Step 2: Create an Exact Match
Start with a pattern that matches ONLY the known instance:
rg -n "exact_vulnerable_code_here"
Verify: Does it match exactly ONE location (the original)?
Step 3: Identify Abstraction Points
| Element | Keep Specific | Can Abstract |
|---|---|---|
| Function name | If unique to bug | If pattern applies to family |
| Variable names | Never | Always use metavariables |
| Literal values | If value matters | If any value triggers bug |
| Arguments | If position matters | Use ... wildcards |
Step 4: Iteratively Generalize
Change ONE element at a time:
- Run the pattern
- Review ALL new matches
- Classify: true positive or false positive?
- If FP rate acceptable, generalize next element
- If FP rate too high, revert and try different abstraction
Stop when false positive rate exceeds ~50%
Step 5: Analyze and Triage Results
For each match, document:
- Location: File, line, function
- Confidence: High/Medium/Low
- Exploitability: Reachable? Controllable inputs?

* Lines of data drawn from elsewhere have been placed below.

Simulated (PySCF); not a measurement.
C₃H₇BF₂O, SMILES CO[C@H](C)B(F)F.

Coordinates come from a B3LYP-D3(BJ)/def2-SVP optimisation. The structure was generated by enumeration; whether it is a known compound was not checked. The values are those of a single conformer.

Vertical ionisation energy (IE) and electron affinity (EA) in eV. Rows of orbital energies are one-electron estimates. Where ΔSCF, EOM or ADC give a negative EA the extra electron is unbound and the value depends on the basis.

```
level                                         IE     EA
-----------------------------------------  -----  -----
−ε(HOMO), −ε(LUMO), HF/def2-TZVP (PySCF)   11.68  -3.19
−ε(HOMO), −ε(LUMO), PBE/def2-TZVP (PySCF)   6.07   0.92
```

- Priority: Based on impact and exploitability
For deeper strategic guidance, see METHODOLOGY.md.
Tool Selection
| Scenario | Tool | Why |
|---|---|---|
| Quick surface search | ripgrep | Fast, zero setup |
| Simple pattern matching | Semgrep | Easy syntax, no build needed |
| Data flow tracking | Semgrep taint / CodeQL | Follows values across functions |
| Cross-function analysis | CodeQL | Best interprocedural analysis |
| Non-building code | Semgrep | Works on incomplete code |
Key Principles
- Root cause first: Understand WHY before searching for WHERE
- Start specific: First pattern should match exactly the known bug
- One change at a time: Generalize incrementally, verify after each change
- Know when to stop: 50%+ FP rate means you've gone too generic
- Search everywhere: Always search the ENTIRE codebase, not just the module where the bug was found
- Expand vulnerability classes: One root cause often has multiple manifestations
Critical Pitfalls to Avoid
These common mistakes cause analysts to miss real vulnerabilities:
1. Narrow Search Scope
Searching only the module where the original bug was found misses variants in other locations.
Example: Bug found in api/handlers/ → only searching that directory → missing variant in utils/auth.py
Mitigation: Always run searches against the entire codebase root directory.
2. Pattern Too Specific
Using only the exact attribute/function from the original bug misses variants using related constructs.
Example: Bug uses isAuthenticated check → only searching for that exact term → missing bugs using related properties like isActive, isAdmin, isVerified
Mitigation: Enumerate ALL semantically related attributes/functions for the bug class.
3. Single Vulnerability Class
Focusing on only one manifestation of the root cause misses other ways the same logic error appears.
Example: Original bug is "return allow when condition is false" → only searching that pattern → missing:
- Null equality bypasses (
null == nullevaluates to true) - Documentation/code mismatches (function does opposite of what docs claim)
- Inverted conditional logic (wrong branch taken)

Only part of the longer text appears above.